A novel chip-scale instrument made from carbon nanotubes may simplify absolute measurements of laser power. Developers of the unit at the National Institute of Standards and Technology (NIST) say it may prove especially useful for measuring light signals transmitted by optical fibers in telecom networks.

NIST 'Nanotubes on a Chip' Aims To Lead  Power Measurements

NIST’s new cryogenic radiometer. Credit: Tomlin/NIST

The prototype device is a miniature version of an instrument called a cryogenic radiometer. It was made using a silicon chip topped with circular mats of CNTs standing on end, according to NIST project leader John Lehman.

The mini-radiometer builds on NIST's previous work using nanotubes to make an ultra-efficient, highly accurate optical power detector. The work advances NIST's ability to measure laser power delivered through fiber for calibration customers, Lehman added.

"This is our play for leadership in laser power measurements. This is arguably the coolest thing we've done with carbon nanotubes. They're not just black, but they also have the temperature properties needed to make components like electrical heaters truly multifunctional," Lehman said in a statement.

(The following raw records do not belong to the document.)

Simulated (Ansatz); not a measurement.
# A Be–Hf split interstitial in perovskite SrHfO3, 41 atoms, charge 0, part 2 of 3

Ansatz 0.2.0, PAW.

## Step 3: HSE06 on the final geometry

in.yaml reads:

The circular patch of CNTs on a pink silicon backing is one component of NIST’s new cryogenic radiometer. The image shows the device at quarter for scale. Gold coating and metal wiring has yet to be added to the chip. The radiometer will simplify and lower the cost of disseminating measurements of laser power.

The tiny circular forests of CNTs are assembled in a special way to create VANTAs ("vertically aligned nanotube arrays"). This approach, Lehman said, have several desirable properties. Most importantly, they uniformly absorb light over a broad range of wavelengths and their electrical resistance depends on temperature. The VANTAs perform three different functions in the radiometer.

One VANTA mat serves as both a light absorber and an electrical heater, and a second VANTA mat serves as a thermistor (a component whose electrical resistance varies with temperature). The VANTA mats are grown on the micro-machined silicon chip, an instrument design that is easy to modify and duplicate. In this application, the individual nanotubes are about 10 nanometers in diameter and 150 micrometers long.

By contrast, ordinary cryogenic radiometers use more types of materials and are more difficult to make. They are typically hand assembled using a cavity painted with carbon as the light absorber, an electrical wire as the heater, and a semiconductor as the thermistor. Furthermore, these instruments need to be modeled and characterized extensively to adjust their sensitivity, whereas the equivalent capability in NIST's mini-radiometer is easily patterned in the silicon.

NIST’s tests were performed at a temperature of 3.9 K, using light at the telecom wavelength of 1550 nanometers.

NIST and other institutes measure laser power by tracing it to fundamental electrical units. Radiometers absorb energy from light and convert it to heat. Then the electrical power needed to cause the same temperature increase is measured. NIST researchers found that the mini-radiometer accurately measures both laser power (brought to it by an optical fiber) and the equivalent electrical power within the limitations of the imperfect experimental setup.

NIST plans to apply for a patent on the chip-scale radiometer. Future research may also address extending the laser power range into the far infrared, and integration of the radiometer into a potential multipurpose "NIST on a chip" device.